Ad Widget

**Linwood** · 19-07-2016, 16:22

I'm not completely following when you say "first check", do you mean the first data item collected alerts with the second trigger you showed?

The second expression says "if the service has been up at all for 5 minutes". If you want "The service has been up all of the 5 minutes" then use min. Bear in mind that conditions of no polling will result in an empty interval, then the very next single item will be all that it sees in the 5 minute period. If you want to make sure it had polls all during the 5 minutes, you'll need also to add something like a count to allow for cases where the host was not polled (zabbix down, host down, first discovery poll).

FInally the normal way to prevent flapping is to build in a more restrictive test for a trigger to return to OK, for example if you want to alert if a service is down at all, you might build in a second check so it does not come OK until it is up steadily for 5-10 minutes, by using the {TRIGGER.VALUE}, e.g.

({TRIGGER.VALUE}=0 and stuff.last(0)=0 ) or
({TRIGGER.VALUE}=1 and stuff.min(10m)=1 )

This sort of structure would alert as soon as a service shows down, and not mark it OK until it has been up for 10 minutes.

**bildz** · 19-07-2016, 16:37

Linwood,

Thanks for the response. When I refer to the first check, I'm referring to the first poll performed. Say I initiated a stop to the service and the service check polls every 60 seconds. After that first poll, I received an alert that the service was down.
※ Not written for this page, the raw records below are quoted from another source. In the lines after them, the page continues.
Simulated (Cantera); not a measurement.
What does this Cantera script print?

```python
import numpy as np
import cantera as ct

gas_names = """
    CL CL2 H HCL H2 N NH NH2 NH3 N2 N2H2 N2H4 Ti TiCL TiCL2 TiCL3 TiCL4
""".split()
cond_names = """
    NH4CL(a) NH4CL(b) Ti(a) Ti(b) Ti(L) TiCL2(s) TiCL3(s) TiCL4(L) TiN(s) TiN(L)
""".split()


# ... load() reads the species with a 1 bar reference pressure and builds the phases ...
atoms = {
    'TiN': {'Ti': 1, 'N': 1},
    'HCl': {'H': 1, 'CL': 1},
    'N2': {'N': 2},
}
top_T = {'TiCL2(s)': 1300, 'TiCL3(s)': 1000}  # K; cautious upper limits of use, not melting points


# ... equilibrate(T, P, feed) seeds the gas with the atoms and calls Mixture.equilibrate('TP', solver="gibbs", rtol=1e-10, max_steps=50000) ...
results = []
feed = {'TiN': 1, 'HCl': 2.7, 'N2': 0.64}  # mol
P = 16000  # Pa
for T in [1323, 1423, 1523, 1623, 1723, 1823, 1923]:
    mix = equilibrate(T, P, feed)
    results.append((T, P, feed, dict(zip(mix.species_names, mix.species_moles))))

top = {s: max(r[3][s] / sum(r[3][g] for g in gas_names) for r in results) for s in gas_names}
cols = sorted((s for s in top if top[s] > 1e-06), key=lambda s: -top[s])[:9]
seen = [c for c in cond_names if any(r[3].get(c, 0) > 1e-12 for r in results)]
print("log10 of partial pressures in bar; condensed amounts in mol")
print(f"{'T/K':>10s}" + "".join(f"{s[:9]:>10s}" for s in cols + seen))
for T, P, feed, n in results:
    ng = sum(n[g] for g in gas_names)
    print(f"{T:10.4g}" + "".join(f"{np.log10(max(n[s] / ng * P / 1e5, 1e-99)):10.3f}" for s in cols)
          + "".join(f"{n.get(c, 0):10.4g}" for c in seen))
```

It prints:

I appreciate the hysteresis example below, but am not sure that it completely resolves the issue I've presented. Please keep in mind that I'm coming from over 18 years experience using Netsaint/Nagios.

Here is the situation I would like to address:

Service stops at 9:00 AM, but is restarted automatically to refresh configuration changes. I'm seeing issues where I'll receive a notification that the service has stopped and then started again. What I'd like to remediate is this.. If the service has been down for 5 minutes, send an alert, otherwise the service is ok. This will ensure that general restarts of the service do not get alerted, as there are many instances in the environment where a configuration is refreshed and requires a service restart.

It's been challenging understanding the true power of triggers and I work best with examples, which I've been unfortunate in locating.

Thanks,

bildz

Originally posted by Linwood

I'm not completely following when you say "first check", do you mean the first data item collected alerts with the second trigger you showed?

The second expression says "if the service has been up at all for 5 minutes". If you want "The service has been up all of the 5 minutes" then use min. Bear in mind that conditions of no polling will result in an empty interval, then the very next single item will be all that it sees in the 5 minute period. If you want to make sure it had polls all during the 5 minutes, you'll need also to add something like a count to allow for cases where the host was not polled (zabbix down, host down, first discovery poll).

FInally the normal way to prevent flapping is to build in a more restrictive test for a trigger to return to OK, for example if you want to alert if a service is down at all, you might build in a second check so it does not come OK until it is up steadily for 5-10 minutes, by using the {TRIGGER.VALUE}, e.g.

({TRIGGER.VALUE}=0 and stuff.last(0)=0 ) or
({TRIGGER.VALUE}=1 and stuff.min(10m)=1 )

This sort of structure would alert as soon as a service shows down, and not mark it OK until it has been up for 10 minutes.

**Linwood** · 19-07-2016, 17:12

Originally posted by bildz

Service stops at 9:00 AM, but is restarted automatically to refresh configuration changes. I'm seeing issues where I'll receive a notification that the service has stopped and then started again. What I'd like to remediate is this.. If the service has been down for 5 minutes, send an alert, otherwise the service is ok. This will ensure that general restarts of the service do not get alerted, as there are many instances in the environment where a configuration is refreshed and requires a service restart.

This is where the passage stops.